After having followed the beginner Java tutorials for Apache Flink on their documentation sites I wanted to try some transformations on my own data. However, I'm having trouble gathering input from my Microsoft SQL database running on a server in the network.
The examples in the section about possible sources for DataSets contain a section that looked like what I need, where a DataSet is built using env.createInput(...) with a JDBCInputFormat. So I added the Maven dependency for Flink JDBC
// create and configure input format
JDBCInputFormat inputFormat = JDBCInputFormat.buildJDBCInputFormat()

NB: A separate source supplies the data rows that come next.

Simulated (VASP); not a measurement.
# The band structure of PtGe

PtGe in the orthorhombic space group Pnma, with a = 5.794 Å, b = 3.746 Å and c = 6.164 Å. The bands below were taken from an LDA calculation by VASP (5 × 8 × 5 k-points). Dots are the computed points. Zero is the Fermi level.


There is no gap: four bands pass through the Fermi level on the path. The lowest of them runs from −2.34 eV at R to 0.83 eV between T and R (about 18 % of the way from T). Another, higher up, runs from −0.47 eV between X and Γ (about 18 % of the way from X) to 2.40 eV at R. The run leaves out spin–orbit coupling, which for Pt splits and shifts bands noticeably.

// create and configure type information for DataSet
TupleTypeInfo typeInformation = new TupleTypeInfo(Tuple2.class, STRING_TYPE_INFO, INT_TYPE_INFO);
// Read data from a relational database using the JDBC input format
DataSet<Tuple2<String, Integer>> dbData = environment.createInput(inputFormat, typeInformation);
JDBC-Class not found. - org.apache.derby.jdbc.EmbeddedDriver at org.apache.flink.api.java.io.jdbc.JDBCInputFormat.open
If you want to read data from a Microsoft SQL Server database, you should use the JDBC driver for SQL Server, not the one for Apache Derby. The JDBC drivers are often included in the DBMS distribution / installation. Maybe Microsoft also offers the corresponding JAR file as a download on a website.
The driver must be added to your classpath. There are two options: 1) bundle it in your application JAR, i.e., add include it in the fat jar or 2) add it to Apache Flink's
./lib folder (note, it must be added to all Flink installations of the cluster.